The near-60 per cent decline in real earnings during the 27-month long downturn to levels first reached more than three decades earlier, ranks among the most punishing profit declines in history.

The magnitude of the contraction during the “Great Recession” is exceeded only by the 87 per cent drop in earnings from their 1916 war-inflated peak to the 1921 low, and the 67 per cent decline registered from 1929 to 1932, as the go-go economy of the “Roaring 20s” slid into the “Great Depression”.

Corporate earnings bottomed during the third quarter of 2009 and have since more than doubled to levels that are just 12 per cent shy of their all-time high. The strength of the rebound has been a pleasant surprise and particularly so given the notable absence of robust revenue growth until the most recent quarter.

Aggressive cost-containment efforts through the downturn allowed margins to bottom almost two percentage points above the previous trough registered during the fourth quarter of 2001. The focus on cost structures has persisted through the upturn to date, such that total expenses, both financing and operating, are only marginally higher than the level registered at the 2007 peak of the previous earnings cycle.

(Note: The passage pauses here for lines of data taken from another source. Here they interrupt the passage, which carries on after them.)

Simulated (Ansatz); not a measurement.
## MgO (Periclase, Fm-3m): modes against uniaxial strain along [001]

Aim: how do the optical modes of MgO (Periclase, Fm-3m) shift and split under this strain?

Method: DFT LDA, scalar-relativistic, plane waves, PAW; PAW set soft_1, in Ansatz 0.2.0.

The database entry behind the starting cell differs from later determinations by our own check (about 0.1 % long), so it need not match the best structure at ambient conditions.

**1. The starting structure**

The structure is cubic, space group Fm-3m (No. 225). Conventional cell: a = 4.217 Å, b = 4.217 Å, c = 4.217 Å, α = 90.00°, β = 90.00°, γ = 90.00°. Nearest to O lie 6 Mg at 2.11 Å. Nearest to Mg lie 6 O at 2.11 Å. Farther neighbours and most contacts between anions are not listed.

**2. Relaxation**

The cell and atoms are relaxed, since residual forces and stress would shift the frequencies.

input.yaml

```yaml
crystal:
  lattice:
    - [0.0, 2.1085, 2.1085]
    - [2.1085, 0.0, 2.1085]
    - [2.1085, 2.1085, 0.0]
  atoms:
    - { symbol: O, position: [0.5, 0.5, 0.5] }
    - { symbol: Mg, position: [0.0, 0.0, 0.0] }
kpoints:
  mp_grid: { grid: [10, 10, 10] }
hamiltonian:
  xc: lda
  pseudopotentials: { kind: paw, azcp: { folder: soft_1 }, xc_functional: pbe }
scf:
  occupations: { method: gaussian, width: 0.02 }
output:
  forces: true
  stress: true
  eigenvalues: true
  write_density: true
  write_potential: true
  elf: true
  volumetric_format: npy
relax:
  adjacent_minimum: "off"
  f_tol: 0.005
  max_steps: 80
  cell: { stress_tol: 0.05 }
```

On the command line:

The incessant focus on costs has seen profit margins jump to within touching distance of an all-time high and robust top-line growth alongside the favourable impact from operating leverage is expected to push earnings past their 2007 record high during the first half of next year.

This is undoubtedly an impressive development compared with previous profit declines of a comparable magnitude. Indeed, the 1916 peak was not revisited in real terms until 1955 – almost four decades later, while the earnings level of 1929 was not reached again until 1948 – almost 20 years later.

This episode will see the corporate sector recoup all the lost ground in just five years.

As favourable as the current earnings expansion has proved to be, investors should not lose sight of the fact that earnings growth, profit margins and profitability are all mean-reverting variables.

Real earnings for example, have oscillated around a trend growth rate of 2 per cent through time and the historical data reveals that there has never been a one-time upward shift in the corporate sector’s per-share earnings power.

This means that the further the level of current earnings from trend, the more violent the subsequent change in direction proves to be.

Current earnings are 10 per cent above trend using dubious operating numbers and almost 25 per cent using more reliable reported data. Expectations call for increases in earnings in 2011 and 2012 to levels that are far removed from trend, such that the next earnings downturn is almost certain to be at least as brutal as the 2000/2002 contraction of more than 30 per cent.

An event that appears to be some way off may be considered irrelevant by some investors, but the key message is that it’s not simply the level of earnings that matters, but also their volatility. The fact of the matter is that the two large profit downturns experienced since the peak of the technology bubble have caused earnings volatility to increase to levels that have not been seen in more than 70 years.

Against this background, investors should pay below-average multiples for a unit of trend earnings and not the 20 – 21 times seen today. Paying high multiples for peak margins has always proved costly and this time will ultimately prove to be no different.